The emerging falaj in old Tanuf
Ibn Battuta was much concerned with matters of ritual, which was far more important in 14th century Islam than it is now. He was writing for a Muslim audience of learned people so such things as he found that differed from the Maliki canonical school of his homeland were very important to him to disseminate. He thus noted of the people of Nizwa,
“They are Ibadi in rite, and they make the congregational prayer on Friday (an ordinary) noon prayer with four ‘bowings’, after they have finished these, the imam reads some verses from the Qur’an and delivers an address in prose, resembling the khutba, in the course of which he uses the formula ‘God be pleased with him’, in respect of Abu Bakr and Omar, but makes no mention of Othman and Ali.”
This is of interest to him because the standard Sunni procedure is to make two bowings before the khutba (or sermon) at the Friday noon prayer, and the reason four bowings were done here, rendering the Friday prayer a regular prayer, was because an Imam was needed for the Friday prayer to be valid, and during this period (12th-15th century) the ruling family in Nizwa, the Nabhani, were considered usurpers and therefore not legitimate Imams, by the Kharijites.
The Kharijite (sect of Islam), which literally means ‘those who leave’ in the sense of ‘seceders’, are neither Sunni nor Shia, but came into being during the First Islamic Civil War or fitna (656-661AD). They believed, as did the Sunnis, that anyone who was qualified could be Caliph, and not as the Shi’a believed, that the Caliph had to be a member of the Prophet’s family. They initially accepted Ali as the fourth Caliph, but they rebelled against his decision to accept arbitration, at the instigation of Mu’awiyyah, who had set himself up as a rival Caliph to Ali in Damascus, regarding the assassination of Othman, the third Caliph - a move which ultimately led to Ali losing first the Caliphate and then his life – he was assassinated by a Kharijite in 661.
The Kharijites now in open revolt against the afore-mentioned Mu’awiyya, moved to Oman and the outer edges of his sphere of influence. Ibadism is generally regarded as an offshoot of Kharijite Islam, which came into being in 750 after the fall of the Ummayad dynasty, when a sub-group of Kharijites known as Ibadis after their founder, chose their own leader or Imam. Despite attempts by the succeeding Abbasid dynasty to impose its rule over them, the Ibadis continued to follow their own doctrine as they do to the present. As for the matter of the mention - and omission - of the first four caliphs, traditional Ibadite dogma considered Othman, the 3rd caliph, to have been an ‘innovator’ who corrupted the early tenets of Islam, and the reasons for the omission of Ali are outlined above.

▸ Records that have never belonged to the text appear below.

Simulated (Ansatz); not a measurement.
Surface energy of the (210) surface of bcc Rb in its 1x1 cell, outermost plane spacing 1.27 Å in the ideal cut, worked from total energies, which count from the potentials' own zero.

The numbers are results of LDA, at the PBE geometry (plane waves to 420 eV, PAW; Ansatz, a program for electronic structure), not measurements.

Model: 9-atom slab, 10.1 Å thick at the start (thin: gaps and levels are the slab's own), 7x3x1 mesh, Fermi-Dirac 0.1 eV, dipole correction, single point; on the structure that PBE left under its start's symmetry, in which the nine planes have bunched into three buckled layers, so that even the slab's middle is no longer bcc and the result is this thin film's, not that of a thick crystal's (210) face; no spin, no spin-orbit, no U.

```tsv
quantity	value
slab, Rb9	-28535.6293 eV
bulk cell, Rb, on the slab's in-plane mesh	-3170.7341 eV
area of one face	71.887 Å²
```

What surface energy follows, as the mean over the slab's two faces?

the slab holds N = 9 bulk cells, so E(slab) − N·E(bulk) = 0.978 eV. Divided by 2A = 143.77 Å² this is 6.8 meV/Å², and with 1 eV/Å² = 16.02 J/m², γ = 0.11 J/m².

While this was all critical stuff in the14th century, it is no longer overmuch pored over except by Islamic historians and scholars. Ibadi Islam as it is practiced in Oman, is extremely tolerant and inclusive. One major difference in the matter of worship or prayer, between Islam and Christianity is that in Islam different sects of Muslims pray together, so it would not be at all unusual for an Ibadite and a Sunni to pray regularly in the same mosque, whereas a Catholic, a Greek Orthodox or even an Anglican would not routinely worship in a Lutheran or a Baptist church, or vice versa for that matter. All Muslims, regardless of denomination, accept the basic five pillars of Islam and despite doctrinal difference, the ritual of prayer is similar enough that it does not matter in what ‘kind’ of mosque they pray.
Oman is the only country where Ibadi’ism is the dominant form of Islam – in Dhofar province the population is mainly Sunni - but there are pockets of Ibadites in North Africa, usually in remote desert or mountainous areas such as Jebel Nafusa in western Libya, the M’zab Valley in Algeria and the island of Djerba in Tunisia.